Organizational structure for mega-projects implementation
A closer look at many mega-projects makes it abundantly clear that we should separate a project’s political side from its implementation side. There are probably very few individuals in the industry who can successfully manage both. It is a challenging balancing act.
Project sponsors have tried different approaches while looking for an optimum one. This challenging task requires consensus. What we have learned is that the top executive must spend most of their time dealing with project sponsors, oversight boards, each stakeholder, plus citizens who may want the project stopped.
Frankly, the time required for the critical part of his or her responsibility – execution of the project and related issues – is not available to the top executive. Thus, it is time we place the implementation responsibility under a leader whose portfolio is “project implementation,” with a small committee appointed to oversee it. The committee members can be chosen for their expertise relevant to the project. Such a group should provide guidance to the project executive.
It is also time to revisit the current guidelines in the form of policies and procedures that have become more of a hindrance than a help for speedy project execution. The five red flags identified above must be addressed in the policies and procedures of the project.
Address red-flag issues
Mega-projects get launched because of the support they initially get from elected officials. The project leaders, whoever they are, must address the hard task of defining a method or formula for allocating costs and time-impact for the red flags identified above. Leaving this most important task to the project implementation team has been the main reason for many articles and reports on mega-project cost delays.
It is time to consider an overview, or an independent review, of project costs and their validation so that a project can indeed be delivered as proposed. Collectively, the two groups should agree upon risk, risk-allocations and adequate time and money allocations.
This is also the time for stakeholders to be included in the discussions. Their inclusion will help do away with many of the surprises and shocks they voice in the matter of construction and time-delay costs. With such a setup in place, the project is ready to be handed over to the execution team.
Population growth, economic growth, worsening traffic conditions, climate changes and the desire for a better quality of life will increase demand for complex solutions and mega-projects. But the examples and reports cited above have eroded some of the trust and the abilities of professionals to deliver projects as promised during the initiation of the project. An honest and open-minded evaluation of mega-projects and the challenges that led them to higher cost and extended delays indicates we must first set up an organizational structure that has a higher probability of success.

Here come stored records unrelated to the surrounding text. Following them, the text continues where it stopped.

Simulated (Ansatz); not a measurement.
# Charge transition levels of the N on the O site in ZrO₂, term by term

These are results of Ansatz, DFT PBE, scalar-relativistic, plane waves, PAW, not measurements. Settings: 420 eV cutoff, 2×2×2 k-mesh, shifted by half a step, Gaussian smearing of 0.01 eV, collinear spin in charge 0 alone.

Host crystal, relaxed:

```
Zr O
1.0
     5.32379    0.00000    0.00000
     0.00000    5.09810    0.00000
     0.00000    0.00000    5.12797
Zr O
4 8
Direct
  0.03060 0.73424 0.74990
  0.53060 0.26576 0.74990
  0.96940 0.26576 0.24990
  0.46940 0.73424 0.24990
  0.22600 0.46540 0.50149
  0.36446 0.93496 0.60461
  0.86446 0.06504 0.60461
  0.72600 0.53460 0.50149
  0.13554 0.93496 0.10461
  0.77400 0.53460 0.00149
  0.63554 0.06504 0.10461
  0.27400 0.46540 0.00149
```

Separation of handling of the politics from project implementation will certainly go a long way in allowing the executive in charge of the project to concentrate on implementation. The skill sets required for the politics and project execution are distinct. The type of structure suggested will breathe new life into project implementation as the top executive chosen for implementation will have the experience, knowledge and the time required to address the day-to-day project challenges. The sponsors for the project should develop policies and procedures to provide the project executive all the needed tools and personnel.
There is also a need to incentivize key employees by raising their compensation for maximizing their effort toward all-round success. To deal with exigencies, the project’s top executive should be given financial authority to approve changes within the contingencies of the project budget, that is, within the funds and the time allocated. This is where the committee overseeing project implementation can exercise its authority.
The chief appointed to manage the politics of the project should know the pulse on its financial state, the hurdles put in front of the project by interested parties, demands for changes, and unreasonable real estate owners’ demands, etc., besides engaging with the public and media on the project’s true status. This chief should also be exploring and seeking additional financial resources in the form of grants wherever available, particularly from stakeholders who draw financial benefits from the project, in addition to promoting the project among the legislative bodies.
There have always been blame-games because of the present organizational structure. It is thus prudent to seriously consider changes in the existing structure so that professionals can do their job and be proud of their hard work and good results. Bad publicity, deserved or otherwise, can force project execution professionals to rethink their future because such bad publicity can push them out of the market.
Technology alone can’t solve this problem. We need seasoned and highly competent professionals on the job to succeed.